Saturday, February 12, 2011

Thoughts on SF Beer Week Opening Gala

It's really hard to deal with the fact that so many people are getting into craft beer, isn't it? (Most of my problems are first world. I admit this out of the gate.) We worked so hard for so long to get people to love things that weren't Miller Lite. Countless "No, here, try this" attempts met with turned up noses, more piss-water comments than one person can possibly be required to handle from someone sucking down well vodka.

And THIS is our reward? The beer dinners we once held precious sell out faster than we can get to a computer. The beers we anticipate for months get snapped off the shelves before you can get off work. The thing we once looked at as "ours" and really wanted everyone to share with us now belongs to everyone. News stories circulate from time to time about how craft beer is outselling everything, beat the recession, and might as well be the only thing keeping the economy afloat, but it's how that trend trickles down that gets me.

And annoys me. Again - first world.

It's not that it should just be OURS, you know, but the system has not scaled itself up to meet demand. Just because there are ten times as many people drinking craft beer doesn't mean production has ramped itself up in the exact same amount. This was terribly clear last night.

Lots of good folks planned the SF Beer Week Opening Gala. Lots of good, smart people, who love beer. It was a largely thankless job for them and I can't imagine how much stress went into it. I'm thankful that they do things like this so I don't have to, but that being said, I'm about to get super critical. I'm sorry, guys, but I sincerely hope you all learn from these mistakes for last year. And, yes, they were absolutely mistakes.

I bought the $45 Early Bird regular ticket instead of the $65 VIP. That mistake gets to be on my part, and I won't be making it again next year. My reasons weren't really financially driven, more that I knew it was unwise for me to start drinking beer at 3:30 in the afternoon, stay through all of my regular ticket friends showing up from 5-9, then try to hit the Toronado after party. $20 for an hour and a half that will probably just lead to me being drunk and belligerent is not the way I wanted to start Beer Week, so I decided to go with the 5:00 option. Of course, had I waited instead of being responsible and buying my ticket early, the day regular ticket sales went on, I could have bought the VIP ticket for $56 via a Groupon knockoff. Brian has already covered that much better than I would over here at All Over Beer, so I'll save myself the breath needed for that one.

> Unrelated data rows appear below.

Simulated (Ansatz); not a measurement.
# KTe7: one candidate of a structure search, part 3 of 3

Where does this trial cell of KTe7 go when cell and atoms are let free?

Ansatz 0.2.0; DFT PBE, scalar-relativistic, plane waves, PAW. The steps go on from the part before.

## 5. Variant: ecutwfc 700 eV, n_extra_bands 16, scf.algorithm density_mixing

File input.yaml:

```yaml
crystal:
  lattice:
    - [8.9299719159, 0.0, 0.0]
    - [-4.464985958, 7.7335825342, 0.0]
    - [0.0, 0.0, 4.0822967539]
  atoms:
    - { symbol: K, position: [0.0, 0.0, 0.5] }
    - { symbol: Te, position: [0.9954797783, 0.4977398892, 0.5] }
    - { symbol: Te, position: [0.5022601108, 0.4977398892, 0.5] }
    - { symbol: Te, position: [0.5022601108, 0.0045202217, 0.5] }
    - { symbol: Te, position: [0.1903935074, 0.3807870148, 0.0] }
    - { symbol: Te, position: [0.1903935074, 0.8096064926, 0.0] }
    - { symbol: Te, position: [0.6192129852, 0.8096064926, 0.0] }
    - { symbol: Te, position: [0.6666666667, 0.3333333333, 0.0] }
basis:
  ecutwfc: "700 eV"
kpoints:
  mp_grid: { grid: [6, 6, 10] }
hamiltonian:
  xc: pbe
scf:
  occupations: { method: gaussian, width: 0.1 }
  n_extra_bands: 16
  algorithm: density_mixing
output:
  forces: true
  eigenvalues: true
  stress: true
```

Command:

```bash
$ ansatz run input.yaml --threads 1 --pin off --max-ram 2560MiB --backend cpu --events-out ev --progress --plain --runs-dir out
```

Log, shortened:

We arrived late, which is a combination of my mistake and Muni being Muni. Delays I am incapable of understanding meant we got there around 6. I had been reading the updates on how bad the line was via Twitter, so I'm not sure what I thought would happen - maybe there was a huge bottleneck at 5 and things would be better an hour later? I couldn't have been more wrong. We waited in line for an hour.

Let's discuss crowd calming, shall we? When we were about 75 people back in line - after we had been waiting for 45 minutes already - someone was sent out to inform the angry, sober people holding $45 tickets on what was happening. He started out by saying that they weren't going to cut off the crowd - yet - and wanted to reassure us that they hadn't overbooked, there's just a fire code on how many people can be inside at once.

Allow me to take a moment to talk about how overbooking goes. I'll use an airplane as an example. An airplane has 200 seats. The airline sells 210 seats. This is traditionally referred to as "overbooking". It is particularly effective on morning flights, because people miss those flights. By overbooking, they can ensure that the 200 seats will be filled. In the event that all 210 people show up, they have to reschedule and offer people new incentives to bail on the flight - a $150 travel voucher for a new flight or something. The airline loses money on this, but since it usually works out, they keep overbooking. And, because airlines are smart enough, they don't get on the speaker and announce "We didn't overbook the plane, but 10 of you that bought tickets can't fit on it."

So let's apply that to something we're all also familiar with, say, a beer festival that opens one of the most popular beer weeks in the country. The building can hold, say, 1000 people. You have two options: you can sell 1000 tickets, or you can overbook. What you CANNOT do is pretend you're not overbooking, because that's ridiculous, and the last thing you should do is tell people who have been standing in line for 45 minutes that you didn't overbook, it's just "fire code". We were reassured, however, that once we got inside, it was going to be "awesome".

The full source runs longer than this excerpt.